Source: The Sunday Times
“That’s the only film of mine that I can sit through today without blushing or wanting to run out” – Basil Wright, director of Song of Ceylon.
Sri Lanka has inspired some notable 20th century artistic masterpieces, from D. H. Lawrence’s poem “Elephant” to Henri Cartier-Bresson’s portfolio of photographs. Then there is Basil Wright’s film Song of Ceylon, one of the finest documentaries ever produced. Made in 1934, it has been assessed - correctly, I think – as the film that has “best projected the image of the country, the soul of its people, and the endless beauty of the landscape with a subtle touch of magic for the world to see and admire.” Indeed, over the decades it has probably done more to publicise the island than any other promotional film.

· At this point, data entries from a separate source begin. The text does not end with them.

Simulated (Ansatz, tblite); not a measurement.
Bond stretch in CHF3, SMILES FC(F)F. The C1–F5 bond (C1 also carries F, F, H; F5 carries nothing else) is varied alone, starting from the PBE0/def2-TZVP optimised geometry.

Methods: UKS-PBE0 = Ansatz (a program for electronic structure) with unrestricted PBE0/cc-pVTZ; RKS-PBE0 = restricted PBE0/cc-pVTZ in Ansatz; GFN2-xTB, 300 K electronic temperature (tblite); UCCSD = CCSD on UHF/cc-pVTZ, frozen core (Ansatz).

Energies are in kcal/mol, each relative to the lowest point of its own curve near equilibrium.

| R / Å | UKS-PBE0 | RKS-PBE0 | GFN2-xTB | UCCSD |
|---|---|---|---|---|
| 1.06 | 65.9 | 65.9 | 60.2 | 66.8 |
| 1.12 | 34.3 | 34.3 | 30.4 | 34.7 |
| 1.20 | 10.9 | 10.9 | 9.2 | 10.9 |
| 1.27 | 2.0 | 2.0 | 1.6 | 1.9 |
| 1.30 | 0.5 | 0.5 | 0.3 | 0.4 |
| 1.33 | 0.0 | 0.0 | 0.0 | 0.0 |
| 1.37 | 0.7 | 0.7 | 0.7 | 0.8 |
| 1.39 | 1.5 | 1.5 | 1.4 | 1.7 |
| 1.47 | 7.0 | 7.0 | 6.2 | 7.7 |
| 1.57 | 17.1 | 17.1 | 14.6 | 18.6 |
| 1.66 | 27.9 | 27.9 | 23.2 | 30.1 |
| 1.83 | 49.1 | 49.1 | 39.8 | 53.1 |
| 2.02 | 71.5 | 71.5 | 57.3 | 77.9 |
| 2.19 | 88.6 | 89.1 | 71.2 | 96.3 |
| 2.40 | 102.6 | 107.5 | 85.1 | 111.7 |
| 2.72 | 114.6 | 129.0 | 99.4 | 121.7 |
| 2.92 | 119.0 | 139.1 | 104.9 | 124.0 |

Song of Ceylon was one of many outstanding documentaries produced in the 1930s by the Empire Marketing Board Film Unit (later the British GPO Film Unit) as the result of the pioneering vision of one man, John Grierson. In 1929, Grierson had directed the influential film, Drifters, which wasthe first example of what came to be called the British Documentary Movement. In the studio-bound British cinema of the time, a film like Drifters that drew its drama at first hand from real life was revolutionary. Grierson’s simple story of the North Sea herring fishery brought what were then new and startling images to the screen.
Grierson was a brilliant theoretician as well as an accomplished film-maker. It was he who first used the term “documentary” in 1926 in a review of Robert Flaherty’s film, Moana. “Of course, Moana, being a visual account of events in the daily life of a Polynesian youth and his family, has documentary value,” he wrote, later defining the word as “the creative treatment of actuality.” And it was he who developed the documentary movement “to bring alive to the citizen the world in which his citizenship lay, and to bridge the gap between the citizen and his community.”
He believed that the “documentary idea demands no more than that the affairs of our time be brought to the screen in any fashion which strikes the imagination and makes observation a little richer than it was. At one level, the vision may be journalistic; at another, it may rise to poetry and drama. At another level again, its aesthetic quality may lie in the mere lucidity of its exposition.”
What we understand by the word documentary precedes Grierson’s coining of it, for cinema began with documentary material called topicals in which the camera passively observed babies eating breakfast, trains arriving at stations, and workers leaving factories. However, audiences soon grew bored with topicals. They demanded of the new medium what they demanded of the older media - the narrative form. Only when Flaherty began to structure his actuality material so that it might satisfy the needs of audiences could Grierson identify a new type of film and call it documentary.
Instead of directing other films, Grierson devoted his energies to establishing a documentary film unit at the Empire Marketing Board in London. He gathered around him a group of young men – Arthur Elton, Paul Rotha, Harry Watt, Edgar Anstey, and Basil Wright, to name but a few – who were all destined to make their own distinctive contribution to the genre.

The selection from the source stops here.